I took this picture specifically to make our cold-snap and snowbound East Coast family jealous:
The boys played outside today after picking Gabriel up from pre-K, and a disastrous trip to Home Depot. Taking 3 kids to Home Depot is bad enough, but since I knew the boys would be all over Katrina again, I put her out of reach in the backpack. Turns out, the boys turned their boisterous attention to each other, and got scolded once by a Home Depot manager (actually he was probably scolding me, as I was frantically searching for the right-sized screw and trying to hold off on reprimanding the boys again for fear of diluting what little control I had left).
At least they got their energy out playing ball in the backyard, on this mild day, just short of being out-and-out-warm.
Katrina got to try another cute shortie outfit today, courtesy of another diaper blowout.
She's decent at supporting herself standing up, once again in between her brothers: Gabriel at this age could hold onto something and stay standing, Julian couldn't stand at all until much much older.
I had very simple goals today. Get in a shower, and pump a little so Katrina can practice the bottle. Incredibly, I met those goals, but it wasn't easy. The shower was only possible because Gabriel entertained Katrina in the Exersaucer and was on the alert to tell me if she started crying.
On top of it, I got a short much-needed nap this morning, while Julian played downstairs with his new connect-the-dot book. And I got in a deep workout at the Y too. Nap, workout, shower...it doesn't get much better than that in my limited daily life.
I keep thinking about ordering a workout DVD I've seen on an infomercial: Hip-Hop Abs. It looks like a lot of fun, and exactly what I need for those days I can't get to the Y. But something on the infomercial really annoys me. They interview people who've gone through the program and who tout its effectiveness, and one of those people is a 40-year-old woman. This is supposed to illustrate just how amazing this program is: it even works on someone as ancient as 40!! Miracles! We can revive the dead! I mean, really! What on earth about being in your 40s limits your ability to work out or be, or get, fit?
Of course, time does take its toll: my skin, my body shape, my hair -- all of it says 40s. And that's fine. I don't deny getting older or the accompanying changes. But this underlying implication that you fall off the face of the earth after 40 is really irritating.

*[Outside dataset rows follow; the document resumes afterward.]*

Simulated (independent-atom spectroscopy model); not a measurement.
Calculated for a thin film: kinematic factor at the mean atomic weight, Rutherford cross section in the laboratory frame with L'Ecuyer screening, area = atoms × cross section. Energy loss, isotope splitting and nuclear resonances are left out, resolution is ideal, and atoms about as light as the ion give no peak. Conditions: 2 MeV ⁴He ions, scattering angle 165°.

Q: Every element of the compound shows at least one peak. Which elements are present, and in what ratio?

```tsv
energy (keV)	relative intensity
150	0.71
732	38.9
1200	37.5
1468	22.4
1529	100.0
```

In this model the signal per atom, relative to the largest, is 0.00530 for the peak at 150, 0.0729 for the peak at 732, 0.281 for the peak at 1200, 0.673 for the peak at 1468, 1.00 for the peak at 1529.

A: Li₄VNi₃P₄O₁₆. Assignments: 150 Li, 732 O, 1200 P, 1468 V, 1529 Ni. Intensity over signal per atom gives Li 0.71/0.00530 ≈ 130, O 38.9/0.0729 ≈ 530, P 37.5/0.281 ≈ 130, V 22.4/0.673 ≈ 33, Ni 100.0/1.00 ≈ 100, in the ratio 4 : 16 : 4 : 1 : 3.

Even a recent letter to the SJ Mercury News supporting older parents damned itself, by saying "Sure, a 60-year-old might not be able to keep up with his 3-year-old's soccer class, but..." What?! Why on earth can't a 60-year-old keep up with a 3-year-old? It's a given when you're 30 that you can keep up with a 3-year-old, just because you're young. But it's not a given that just because you're older, you can't. I have no intention of being outrun by a 3-year-old when I'm 60.
My friends who are still in their 20s and 30s, take note! Don't buy it! You'll turn 40 someday too, and there is absolutely no reason you can't be fit and energetic and completely yourself. It's actually quite light here on the dark side!
OK, rant over. I guess I have extra energy for it after running a mile on the treadmill today. A mile! Me! A sworn treadmill-hater and non-runner! Turns out, I'm motivated by distance, not time. I'm still not crazy about the treadmill, but I sure like how much stronger I feel. I'm gonna need it. Let's see if I still have the energy for this same rant when I'm 50!